A “waiver” means the approval by the Board of a material departure from a provision of this Code. An “implicit waiver” means the Company’s failure to take action within a reasonable period of time regarding a material departure from a provision of this Code that has been made known to an executive officer of the Company. An “amendment” means any amendment to this Code other than minor technical, administrative or other non-substantive amendments hereto.

All persons should note that it is the Company’s intention to grant or to permit waivers from the requirements of this Code only in limited and exceptional circumstances. Any waiver of the Code may only be made by the Board after disclosure of all material facts by the person seeking the waiver and will be promptly disclosed to the Company’s stockholders in accordance with the rules and regulations of the SEC and the listing requirements of The Nasdaq Stock Market LLC. The Company expects full compliance with this Code.

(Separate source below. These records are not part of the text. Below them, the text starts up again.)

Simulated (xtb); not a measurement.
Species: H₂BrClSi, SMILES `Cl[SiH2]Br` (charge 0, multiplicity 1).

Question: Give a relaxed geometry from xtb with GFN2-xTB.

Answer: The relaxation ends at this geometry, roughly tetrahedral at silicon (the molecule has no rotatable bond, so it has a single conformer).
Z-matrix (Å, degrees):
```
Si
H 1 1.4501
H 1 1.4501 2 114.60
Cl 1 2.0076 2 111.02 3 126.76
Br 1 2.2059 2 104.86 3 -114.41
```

8.Insider Information and Securities Trading

No person who is aware of material, non-public information about the Company may, directly or indirectly, buy or sell the Company’s securities or engage in another action to take advantage of such information. It is also against the law to “tip” others who might make an investment decision based on material, non-public information about the Company. For example, using material, non-public information to buy or sell the Company’s securities, options in the Company’s securities or the securities of any Company supplier, customer or competitor is prohibited. The consequences of insider trading violations can be severe, including fines, criminal penalties, and disciplinary action by the Company, up to and including termination of employment. These rules also apply to the use of material, nonpublic information about other companies (including, for example, our customers, competitors and potential business partners). In addition to directors, officers or employees, these rules apply to each such person’s spouse, children, parents and siblings, as well as any other family members living in such person’s home. Please refer to the Company’s Insider Trading Policy for additional information.



9.Financial Statements and Other Records

All of the Company’s books, records, accounts and financial statements must be maintained in reasonable detail, must appropriately reflect the Company’s transactions and must both conform to applicable legal requirements and to the Company’s system of internal controls. Unrecorded or “off the books” funds or assets should not be maintained unless permitted by applicable law or regulation.

Records should always be retained or destroyed according to the Company’s record retention policies. In accordance with those policies, in the event of litigation or governmental investigation, please consult the Board or the Company’s internal or external legal counsel.

10.Improper Influence on Conduct of Audits

No director or officer, or any other person acting under the direction thereof, shall directly or indirectly take any action to coerce, manipulate, mislead or fraudulently influence any certified public accountant or other person engaged in the performance of an audit or review of the financial statements of the Company or take any action that such person knows or should know that if successful could result in rendering the Company’s financial statements materially misleading. Any person who believes such improper influence is being exerted should report such action to such person’s supervisor, or if that is impractical under the circumstances, to the Chair of the Audit Committee.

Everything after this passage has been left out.